The memorial service was held outdoors under a large white tent, a fitting setting for the former itinerant preacher.

After a decade preaching on the road, Mr. Humbard settled in Akron in 1952, the same year he saw one of the first television programs broadcast live in northeast Ohio.

The son of Pentecostal evangelists, Mr. Humbard saw the power of television, Mr. Jones said, recalling how Mr. Humbard visited a TV station manager a dozen times - refusing to give up on his vision - before he agreed to put him on the air.

Mr. Humbard began with a renovated theater in 1953 and later the $4 million domed Cathedral of Tomorrow.

The broadcast, also called Cathedral of Tomorrow, developed into a mixture of preaching and music, with Humbard's wife, Maude Aimee, an accomplished gospel singer, and the Cathedral Quartet as regular performers. The Humbards' children also performed.

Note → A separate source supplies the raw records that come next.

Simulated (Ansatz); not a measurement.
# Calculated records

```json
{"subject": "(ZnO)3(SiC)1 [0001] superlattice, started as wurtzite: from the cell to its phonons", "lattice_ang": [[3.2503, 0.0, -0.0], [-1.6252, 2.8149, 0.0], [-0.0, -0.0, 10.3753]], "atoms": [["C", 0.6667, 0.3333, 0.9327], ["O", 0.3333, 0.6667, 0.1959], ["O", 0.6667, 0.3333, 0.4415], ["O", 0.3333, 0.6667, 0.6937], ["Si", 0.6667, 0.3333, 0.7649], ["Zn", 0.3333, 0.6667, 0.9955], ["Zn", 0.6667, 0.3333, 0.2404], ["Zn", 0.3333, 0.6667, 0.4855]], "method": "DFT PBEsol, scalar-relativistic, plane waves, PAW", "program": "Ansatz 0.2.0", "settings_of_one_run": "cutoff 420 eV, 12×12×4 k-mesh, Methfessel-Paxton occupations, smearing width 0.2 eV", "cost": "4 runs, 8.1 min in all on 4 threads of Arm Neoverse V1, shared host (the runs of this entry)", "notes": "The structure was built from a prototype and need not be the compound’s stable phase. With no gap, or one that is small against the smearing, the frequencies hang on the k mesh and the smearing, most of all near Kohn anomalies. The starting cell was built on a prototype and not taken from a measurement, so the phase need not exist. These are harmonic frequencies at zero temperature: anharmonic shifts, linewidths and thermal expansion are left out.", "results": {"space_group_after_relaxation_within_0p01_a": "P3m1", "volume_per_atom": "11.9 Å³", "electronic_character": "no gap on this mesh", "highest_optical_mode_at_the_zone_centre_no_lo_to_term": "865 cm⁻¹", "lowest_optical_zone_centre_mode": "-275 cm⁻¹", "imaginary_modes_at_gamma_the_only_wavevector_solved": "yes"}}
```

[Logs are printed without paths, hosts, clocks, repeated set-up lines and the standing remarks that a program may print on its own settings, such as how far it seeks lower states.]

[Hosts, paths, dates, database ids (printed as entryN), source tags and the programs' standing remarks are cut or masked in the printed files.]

By 1979, the show was broadcast in the United States, Canada, Europe, the Middle East, Far East, Australia, and Latin America. His syndicated program appeared on more TV stations in America than any other program by 1970.

The preacher's rose-covered casket was carried in to a bagpiper playing "Amazing Grace," and televangelist Benny Hinn led the funeral service.

Richard Roberts, son of preacher Oral Roberts, spoke and thanked the Humbard family for what they've meant to his family. A letter from Pat Robertson, founder of the Christian Coalition, was read. He noted that Mr. Humbard, at the height of his popularity, was "America's preacher."

Elizabeth Humbard spoke of her father's love for his family and recalled as a child sitting in his office in her pajamas on Saturday evenings as he prepared his sermon for the next day.

Burial was planned for today at Rose Hill Burial Park in Akron.